Posts Tagged ‘Conflict’

Misery Loves Company

Posted on: February 17th, 2011 by Claire - 15 Comments

Meet Mr X.

He could easily be described as too content. He has a kind of Panglossian optimism that drives most people around him crazy. In a nutshell, he’s happy.

It’s challenging throwing decent obstacles at this guy, because he takes them in his stride, looks on the bright side and carries on as usual. Of course I plan to crack him. In the next 80,000 words I’m going to make him miserable and then pull him out of the other side. Why would I do this to him? Well, because it’s fiction, and that’s what we do to our characters. No-one likes to read about people who start happy, end happy and are happy during the middle parts too. Right?

Today I read a blog post along these lines, which asks the question ‘Are happy characters boring to read?’ Why do we feel the need to drag them through conflict situations in the name of good fiction?

1. Why do stories need conflict/unhappiness?

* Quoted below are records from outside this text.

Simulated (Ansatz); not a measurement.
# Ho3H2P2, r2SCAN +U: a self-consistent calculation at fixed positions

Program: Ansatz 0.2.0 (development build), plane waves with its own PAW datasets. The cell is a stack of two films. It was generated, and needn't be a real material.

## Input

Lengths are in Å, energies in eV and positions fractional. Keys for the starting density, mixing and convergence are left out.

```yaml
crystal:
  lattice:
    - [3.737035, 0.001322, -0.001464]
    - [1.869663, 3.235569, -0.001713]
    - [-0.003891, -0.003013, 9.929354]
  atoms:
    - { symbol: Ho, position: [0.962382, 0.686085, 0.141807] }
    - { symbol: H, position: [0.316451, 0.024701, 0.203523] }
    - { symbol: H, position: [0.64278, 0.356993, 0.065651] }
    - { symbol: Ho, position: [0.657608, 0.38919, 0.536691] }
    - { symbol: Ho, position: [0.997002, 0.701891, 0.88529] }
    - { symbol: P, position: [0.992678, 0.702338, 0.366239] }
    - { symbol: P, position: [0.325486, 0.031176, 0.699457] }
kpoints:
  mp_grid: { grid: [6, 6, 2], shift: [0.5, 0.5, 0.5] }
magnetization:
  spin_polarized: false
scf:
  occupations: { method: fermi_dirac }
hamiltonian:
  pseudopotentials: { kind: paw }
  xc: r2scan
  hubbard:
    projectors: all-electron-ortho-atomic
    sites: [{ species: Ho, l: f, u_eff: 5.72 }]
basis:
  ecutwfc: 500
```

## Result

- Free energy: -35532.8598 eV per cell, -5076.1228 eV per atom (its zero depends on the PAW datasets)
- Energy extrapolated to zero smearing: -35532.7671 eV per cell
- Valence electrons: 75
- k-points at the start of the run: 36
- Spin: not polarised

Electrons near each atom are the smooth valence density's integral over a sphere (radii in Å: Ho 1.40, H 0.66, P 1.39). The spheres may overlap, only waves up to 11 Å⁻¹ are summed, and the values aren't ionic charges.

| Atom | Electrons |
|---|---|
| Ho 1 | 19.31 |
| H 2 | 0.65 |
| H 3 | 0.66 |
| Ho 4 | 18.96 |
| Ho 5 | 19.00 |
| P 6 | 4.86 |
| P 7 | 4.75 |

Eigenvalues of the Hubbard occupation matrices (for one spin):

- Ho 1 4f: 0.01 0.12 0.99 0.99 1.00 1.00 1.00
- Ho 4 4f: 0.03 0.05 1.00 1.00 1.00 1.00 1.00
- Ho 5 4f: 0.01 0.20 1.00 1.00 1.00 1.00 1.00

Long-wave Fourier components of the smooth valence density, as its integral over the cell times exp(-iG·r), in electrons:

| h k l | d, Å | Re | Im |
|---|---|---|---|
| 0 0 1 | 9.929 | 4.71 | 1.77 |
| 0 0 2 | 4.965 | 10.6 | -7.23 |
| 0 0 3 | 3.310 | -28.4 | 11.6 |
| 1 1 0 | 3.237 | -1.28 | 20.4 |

Because misery loves company. Our lives are not, in general, blissfully happy. Hearing stories about how others overcome problems helps us understand we are not alone, perhaps learn ways of managing difficult situations. Not only do we take vicarious pleasure in others’ suffering but it is good to hear that others face conflict and prevail. There is hope for us too. The troughs of unhappiness emphasise the peaks of success.

From a very early age, in the stories we tell to children, we introduce danger, evil and conflict and we show how it can be beaten, how even the most unlikely hero can triumph against all odds.

2. What kind of conflict?

While I was thinking about conflict I pulled out Maslow’s Hierarchy of needs. If you’re not familiar with this theory you can read a summary here. My character, Mr X, has met his physiological and safety needs and he’s not particularly interested in moving higher up the pyramid. He’s content at a fairly basic level. My challenge, in introducing conflict, is either to take away some of his safety/physiological satisfaction or to make him aspire to the other elements on the pyramid. Whilst I was plotting this out, I came up with a hypothesis. It’s a great generalisation, but I’d love to know what you think:

When you read a book where the conflict in concentrated in those areas (family, sex, love, self esteem, confidence) – who tends to have written those stories? Would it be too much of a generalisation to say women writers have a strong focus in these areas?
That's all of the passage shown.